Thursday, June 5, 2008

I have very few goals in life. To get the pit stains out of my 2(x)ist t-shirts, to separate my giant bag of batteries into Still Useful or Dead; to get David Sedaris to autograph my first edition of Barrel Fever. He's in town to promote his new book, When You Are Engulfed in Flames, so I get to the bookstore eighteen hours early to snag a seat in the very first row.

I sit and read for maybe twelve hours. I'm next to the Pet Care section, and unwilling to stray more than five feet from my chair, I can now safely deworm a Shih Tzu. The place is just about full, and a Barnes & Noble employee takes the stage to explain the rules. No flash photos, since eight thousand going off at once can permanently blind somebody. For autographs, they'll take one row at a time, starting with the front. Mr. Sedaris will sign just about anything except drawings we've done of him.

This hits me like an arrow to the heart. Here I've assumed I'm his biggest fan, buying Barrel Fever the second it hit the stores. I've never tried to draw him, though. I thought his crinkly eyes and cautious nose were simply uncapturable.

I continue reading -- did you know that every morning you have to clear the glands of boxers, squeezing their buttocks like Spanish limes? -- and she takes the stage again. "David's turned up early," she declares. "He's going to start signing things now." We all shriek with delight as he takes his seat behind the desk and she heads to the front row.

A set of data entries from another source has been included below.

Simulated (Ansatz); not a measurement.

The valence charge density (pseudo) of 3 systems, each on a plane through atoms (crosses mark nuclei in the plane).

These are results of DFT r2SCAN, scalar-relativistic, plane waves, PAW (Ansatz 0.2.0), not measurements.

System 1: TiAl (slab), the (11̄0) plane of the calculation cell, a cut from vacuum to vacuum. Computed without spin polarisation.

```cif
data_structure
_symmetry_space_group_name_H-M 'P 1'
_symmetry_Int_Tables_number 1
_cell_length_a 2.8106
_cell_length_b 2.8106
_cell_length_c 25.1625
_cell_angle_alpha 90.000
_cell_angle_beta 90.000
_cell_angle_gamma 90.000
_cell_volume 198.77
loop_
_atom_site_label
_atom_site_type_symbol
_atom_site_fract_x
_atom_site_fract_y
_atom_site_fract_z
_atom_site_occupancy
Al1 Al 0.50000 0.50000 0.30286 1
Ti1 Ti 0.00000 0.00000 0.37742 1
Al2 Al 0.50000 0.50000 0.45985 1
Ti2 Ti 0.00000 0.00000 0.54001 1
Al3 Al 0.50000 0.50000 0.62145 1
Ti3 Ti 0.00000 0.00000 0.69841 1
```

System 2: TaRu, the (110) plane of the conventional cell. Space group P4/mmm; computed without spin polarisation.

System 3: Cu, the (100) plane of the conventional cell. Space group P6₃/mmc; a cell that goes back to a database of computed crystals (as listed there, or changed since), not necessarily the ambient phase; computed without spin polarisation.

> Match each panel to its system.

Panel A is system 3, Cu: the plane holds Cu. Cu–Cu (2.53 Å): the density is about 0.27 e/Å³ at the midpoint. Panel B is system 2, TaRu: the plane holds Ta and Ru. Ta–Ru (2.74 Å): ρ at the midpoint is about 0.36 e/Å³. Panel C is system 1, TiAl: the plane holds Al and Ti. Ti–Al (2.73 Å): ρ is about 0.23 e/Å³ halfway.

She asks the first person who he wants the book dedicated to. "Lurene," he replies. She writes it in big letters on a Post-It, sticks it on the title page, and sends him up to get the autograph. She moves down the row, repeating this at every seat, and by the time she gets to me she's written names on thirteen Post-Its. Mike, Kevin, Walter, Shoshanna. "Who do you want this dedicated to?" she asks me.

I've never understood this. Why would somebody want an author to personally address them in a book? He isn't giving it to them. He didn't sit there while he was writing and think, "You know, Lurene's really going to love this book. It seems pretty stupid, and even close to pitiful to pretend that you and the author are on a first-name basis. "Actually," I say, "could I get him to write something funny in it?"

She glares at me, like I've run into Gordon Ramsay on a street corner and asked him to whip me up Steak Diane. "You know, he's a writer," I say. "He should be able to come up with something."

"Why don't you think of something and he'll write it?"

"I don't want to put words in his mouth."

We stare at each other for five or ten minutes before I snap. "Okay, how about this," I say. "'Every story a classic.'" She scowls like she's swallowed a bad clam. "You know, it's kind of flattering," I continue. "I'm not asking him to write, 'I get sailors drunk and then suck on their jockstraps.' And it's only four freakin' words."

Reluctantly she writes it on a Post-It and sends me up to the stage. Mr. Sedaris sees the Post-It and I immediately backtrack. "I just wanted you to write something funny," I say.

He smiles. "Do you mind if I edit it?" he asks. I say that's fine. And as he signs it, I think, you know, I'll bet I could capture those eyes.

4 comments:

S said...

I just have one question: Where the hell was Raoul?

Lipstick Mystic said...

Cool beans - you got Sedaris to autograph your book!

I just read When You Are Engulfed in Flames in, like, one sitting, but then it was 97 degrees outside and only one room in the house has air conditioning and there wasn't much point in moving my butt for the day.

Not his most exciting work - and he reuses certain characters and incidents, but still fun.

Did you curl up in his lap and tell him you weren't leaving until he coughed up a referal to his literary agent?

'Cause that's what you need to be doing - stalking Augusten Burroughs, David Sedaris, and Jonathan Ames until one of them coughs up a reference for you.

Just my opinion of course!

RomanHans said...

Hey LM! Good to see you.

I've written to everybody's literary agent, whether or not I had a referral. I still haven't heard back from yours after something like two months.

I think that's why I don't have an agent any more: after four months of silence I emailed him and asked, "Um, what exactly are you DOING?" Seems he sent my book to eight publishers and then, evidently, lost interest.

Lipstick Mystic said...

Sorry to hear the agent thing hasn't yet been fruitful for you. Hmm. Time to ingratiate yourself with a different group of them, I suppose - and please don't give up! Send out more submissions until somebody not only adopts you but pushes until they stir up some nice deals. You can do it!